Camelbak Hydration Pack

When I first learned I needed some sort of fuel and hydration pack to use while marathon training, I got the typical Nathan brand waist/hip belt. With a pocket for food and a water bottle attached on each side, it suited my needs. I used is for a few years, but when I started going longer than 22 miles in training, it wasn’t enough fluid. Rather than get one of those belts that look like they have a gazillion (but really only 4) water bottles flailing from every direction while you run, I decided to try a hydration backpack. I didn’t want to spend much money on the idea, because I didn’t know if I’d like it. An Amazon search found me one for twenty bucks.

Oh my word – what a difference it makes to carry fluid on your back rather than your hips. The mouthpiece was weird, and it was miserable to even try to clean. It didn’t have a chest strap which made it slide around, but it was still better than the belt.
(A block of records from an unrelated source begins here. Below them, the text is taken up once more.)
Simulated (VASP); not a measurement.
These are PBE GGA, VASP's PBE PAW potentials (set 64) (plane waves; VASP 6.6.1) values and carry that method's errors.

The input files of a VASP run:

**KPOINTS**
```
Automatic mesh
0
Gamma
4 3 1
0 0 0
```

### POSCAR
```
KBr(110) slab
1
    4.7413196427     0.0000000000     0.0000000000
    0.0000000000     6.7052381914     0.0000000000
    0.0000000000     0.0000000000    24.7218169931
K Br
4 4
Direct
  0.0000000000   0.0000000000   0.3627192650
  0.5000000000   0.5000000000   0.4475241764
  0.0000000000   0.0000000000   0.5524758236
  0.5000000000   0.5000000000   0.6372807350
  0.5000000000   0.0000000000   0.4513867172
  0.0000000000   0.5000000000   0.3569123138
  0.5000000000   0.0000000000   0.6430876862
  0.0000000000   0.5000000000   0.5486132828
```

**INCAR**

It didn’t take me long to upgrade to the Camelbak brand. I’ve used the Hydrobak model, but now have the Circuit hydration pack and I love it. The 1.5 liter flask is perfect for the amount of fluids I need. There’s plenty of pockets for phone and key storage, as well as pouches for nutrition, so you don’t really need a belt. The Camelbak brand has a chest strap to make running with a backpack much more comfortable, and the mouthpiece is easier to drink from. I know all hydration backpacks are a pain to clean, but this one isn’t as bad as my first off-brand amazon purchase. The tube cleaning brush they sell is helpful and the backpack shell I just throw in the wash.

Some runners don’t like training with the extra fluid weight and prefer to map out water stops along their route. But I use the backpack as a training tool, and wear it when I’m doing runs of 15 or more miles. I just like feeling that much lighter on race day.